The system, which grounded flights and blanketed parts of the Southwest in snow over the weekend, is expected to pummel the state with freezing rain and create icy spots in some areas.

Orange and Person county schools have posted a two-hour delayed start for Tuesday.

Although rain could foul plans for thousands of Thanksgiving travelers, there's little chance of severe weather, WRAL Chief Meteorologist Greg Fishel said.

Still, the complex weather pattern is expected to create bizarre temperature fluctuations over a matter of hours, he said.

"The thing we are really watching is that we could have a 25- to 30-degree temperature spread, across one county, from tomorrow afternoon into the wee hours of Wednesday morning," he said. "It's going to be a wild temperature ride as we head into tomorrow night and early Wednesday," he said.
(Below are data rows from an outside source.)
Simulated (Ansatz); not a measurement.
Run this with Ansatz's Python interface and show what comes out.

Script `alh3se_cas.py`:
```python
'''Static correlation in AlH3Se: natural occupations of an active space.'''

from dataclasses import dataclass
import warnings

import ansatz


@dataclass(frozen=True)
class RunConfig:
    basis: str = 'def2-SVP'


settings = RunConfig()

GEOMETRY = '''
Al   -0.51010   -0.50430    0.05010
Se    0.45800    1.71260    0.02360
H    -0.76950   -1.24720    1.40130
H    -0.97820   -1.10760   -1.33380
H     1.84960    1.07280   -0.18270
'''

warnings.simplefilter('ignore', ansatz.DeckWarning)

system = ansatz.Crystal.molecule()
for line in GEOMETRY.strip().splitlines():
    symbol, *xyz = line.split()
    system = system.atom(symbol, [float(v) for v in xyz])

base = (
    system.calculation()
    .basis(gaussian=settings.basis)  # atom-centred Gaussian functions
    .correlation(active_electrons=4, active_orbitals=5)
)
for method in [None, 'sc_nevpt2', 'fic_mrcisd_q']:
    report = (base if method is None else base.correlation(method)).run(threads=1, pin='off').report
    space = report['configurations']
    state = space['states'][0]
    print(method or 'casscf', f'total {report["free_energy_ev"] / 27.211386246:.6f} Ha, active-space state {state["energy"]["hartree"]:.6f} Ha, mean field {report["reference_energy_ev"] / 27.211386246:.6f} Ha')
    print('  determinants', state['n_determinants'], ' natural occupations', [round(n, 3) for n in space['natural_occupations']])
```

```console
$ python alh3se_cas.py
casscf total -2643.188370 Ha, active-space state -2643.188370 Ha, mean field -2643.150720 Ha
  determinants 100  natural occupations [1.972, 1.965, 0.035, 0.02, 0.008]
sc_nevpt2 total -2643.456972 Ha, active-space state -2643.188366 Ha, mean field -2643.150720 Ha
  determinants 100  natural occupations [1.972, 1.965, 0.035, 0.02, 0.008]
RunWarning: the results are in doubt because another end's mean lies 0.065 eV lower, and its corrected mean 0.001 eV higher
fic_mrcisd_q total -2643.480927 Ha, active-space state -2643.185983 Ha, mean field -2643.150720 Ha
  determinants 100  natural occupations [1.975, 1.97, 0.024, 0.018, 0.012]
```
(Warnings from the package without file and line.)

Rain will start falling late Monday, adding moisture to dry air that has settled over the region in the past few days.

"When you drop precipitation into dry air, the temperature comes down, the dew point comes up," Fishel said. "Where they meet is where the temperature ends up settling."

Most of the wintry mix will stay north and west of the Triangle, with Raleigh more likely to see a rainout. As much as three inches of rain could fall and flooding is possible in low-lying areas.

Temperatures are likely to climb between midnight and dawn Tuesday. Then warm air from the Atlantic Ocean will sweep in and modify temperatures. By 1 p.m., it may be in the 30s in Raleigh but in the 50s in points south.

As the warm air flows into the Triangle, temperatures "will scratch and claw and do whatever it can" to get into the 50s or even the 60s Tuesday afternoon. Then the mercury will start falling again.

On Wednesday, the busiest travel day of the calendar year, it will again be miserably wet, windy and cold. An overnight low of 40 is expected, and the high will only hit 45.

Thanksgiving Day should be dry and mostly sunny, but the winter chill will stick around. A high of 40 is in the forecast for Raleigh.

"Sunshine will return Thanksgiving Day, but the temperatures won't rebound at all," WRAL meteorologist Elizabeth Gardner said.